The above-mentioned commitments shall last as long as said information shall not become part of the public domain, and in any event, at least for 5 (five) years after the end of the Services.
Nevertheless, these confidentiality obligations shall not apply to information which was already known to the public at the time of its communication or which would subsequently become known, without any fault on the part of the receiving party.
Furthermore, this confidentiality clause shall not prohibit OUTSCALE from quoting the CLIENT in reference.
17 – Termination of the Agreement
17.1 Termination at the CLIENT’s initiative
The CLIENT may terminate the Agreement according to the conditions set forth in the Specific Conditions or, if there are no indications in the Specific Conditions, according to the procedure described below.
The CLIENT may terminate the Agreement, at any time, by sending an email to email@example.com indicating its identity, its email adress and the references of the Services to be terminated.

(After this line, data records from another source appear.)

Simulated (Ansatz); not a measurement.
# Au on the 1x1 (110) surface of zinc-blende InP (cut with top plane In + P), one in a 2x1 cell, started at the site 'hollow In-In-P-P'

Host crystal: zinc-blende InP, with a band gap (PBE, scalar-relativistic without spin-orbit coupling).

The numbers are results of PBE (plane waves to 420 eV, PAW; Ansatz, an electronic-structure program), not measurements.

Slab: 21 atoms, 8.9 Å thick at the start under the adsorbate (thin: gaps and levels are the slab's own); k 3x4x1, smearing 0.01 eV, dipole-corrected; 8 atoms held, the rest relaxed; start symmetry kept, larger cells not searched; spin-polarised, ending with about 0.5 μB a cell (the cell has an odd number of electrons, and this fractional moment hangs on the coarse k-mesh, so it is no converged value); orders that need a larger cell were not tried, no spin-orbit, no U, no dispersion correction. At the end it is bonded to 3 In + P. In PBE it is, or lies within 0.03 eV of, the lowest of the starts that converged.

OUTSCALE must acknowledge receipt of this termination by return email.
The termination will take effect ten (10) clear days after the acknowlegement of receipt by OUTSCALE.
Before the effective termination date, the CLIENT must imperatively recover all its Data hosted at OUTSCALE, as indicated in the article “Recovery of its Data by the CLIENT / Conservation of data by OUTSCALE”.
17.2. Termination at OUTSCALE’s initiative
(i) Termination for non-compliance with the financial conditions by the CLIENT
If the CLIENT fails to comply with the financial conditions of the Agreement, OUTSCALE shall notify the Client by email that it has breached the financial conditions and that it must remedy said breach within 7 (seven) clear days:
- starting from the day after the due date in the event of late payment,
- starting from the date on which OUTSCALE notices that the CLIENT’s bank details are no longer valid,
- starting from the date on which the CLIENT’s banking establishment refuses to make payment,
- starting from the date on which OUTSCALE notices the breach for any other breaches.
If the CLIENT has not remedied the breach within the 7 (seven) clear days allotted, OUTSCALE shall issue a second reminder by email to ask the CLIENT to remedy the breach(es) of the financial conditions within 7 (seven) clear days.
After this second reminder, OUTSCALE may suspend the Services at any time and block the CLIENT’s access to its resources (such as Virtual Machines, Object Storage Service, etc.) including the related Data.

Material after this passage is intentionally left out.